It was a hot weekend, and David wanted to make ice cream. I didn’t tell him that after we make the ice cream we would have to freeze it and not be able to eat it right away until it was too late. But he wasn’t too mad at me, because we conceived a pretty awesome ice cream flavor: chocolate hazelnut banana. We used an existing chocolate ice cream recipe and added our awesome twist!
We bought some hazelnuts from a little market on 1st Avenue; I didn’t want to splurge on the already roasted kind, so I bought the raw ones and roasted and peeled them myself. I’m so frugal!
Feel free to use your favorite chocolate ice cream recipe and add a chopped banana some hazelnuts in during the last few minutes of freezing. Our recipe isn’t too chocolatey. It’s a good companion for the other flavors in here, because nothing overpowers another flavor or texture. Or take a shortcut and defrost your favorite ice cream a bit, add your add-ins, and re-freeze. We won’t tell anyone!
Chocolate Hazelnut Banana Ice Cream loosely adapted from Delicious Ice Cream
Ingredients:
- 1 1/4 cups milk
- 1 vanilla bean
- 3 1/2 ounces semisweet chocolate
- 3 egg yolks
- 1/2 cup sugar
- 1 1/4 cups heavy cream
- heaping 1/2 cup roasted, peeled hazelnuts
- 1 banana, chopped
Directions:
- Heat milk in a large saucepan. Split open the vanilla bean and scrape seeds into the milk. Add whole bean into the milk and heat. Remove from heat right before boiling and let stand for 30 minutes.
- Take the vanilla bean out of the milk and add chocolate in pieces, heating and stirring constantly until smooth.
- Whisk the egg yolks and vanilla in a large bowl or the bowl of your stand mixture until pale and the mixture leaves a trail when whisk is lifted. Slowly add the chocolate mixture into the egg mixture, stirring constantly.
- Strain the mixture into a clean saucepan and cook over low heat for 10 to 15 minutes, stirring constantly, or until it thickens enough to coat the back of a wooden spoon. Do not let it boil!
- Remove custard from heat and let col for at least 1 hour, occasionally stirring to prevent a skin from forming on top.

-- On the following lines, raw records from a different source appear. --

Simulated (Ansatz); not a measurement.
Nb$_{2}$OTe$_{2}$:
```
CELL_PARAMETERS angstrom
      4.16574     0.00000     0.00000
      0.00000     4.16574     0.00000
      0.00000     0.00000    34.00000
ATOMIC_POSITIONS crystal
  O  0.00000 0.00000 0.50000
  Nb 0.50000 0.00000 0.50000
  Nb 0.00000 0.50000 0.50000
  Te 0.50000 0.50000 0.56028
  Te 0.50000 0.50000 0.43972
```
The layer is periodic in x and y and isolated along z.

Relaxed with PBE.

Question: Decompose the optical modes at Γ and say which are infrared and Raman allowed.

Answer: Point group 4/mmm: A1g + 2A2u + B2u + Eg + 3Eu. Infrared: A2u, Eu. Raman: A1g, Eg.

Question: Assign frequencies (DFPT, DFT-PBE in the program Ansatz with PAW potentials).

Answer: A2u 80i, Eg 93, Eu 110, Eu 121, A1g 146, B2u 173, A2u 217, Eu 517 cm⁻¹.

- Whip the cream until it holds its shape and refrigerate until ready to use.
- Fold the whipped cream into the cold custard, then churn the mixture in your ice cream maker according to instructions. Add nuts and banana during the last 5 minutes of freezing.
- Put the ice cream in a covered container and freeze in the freezer for at least two hours.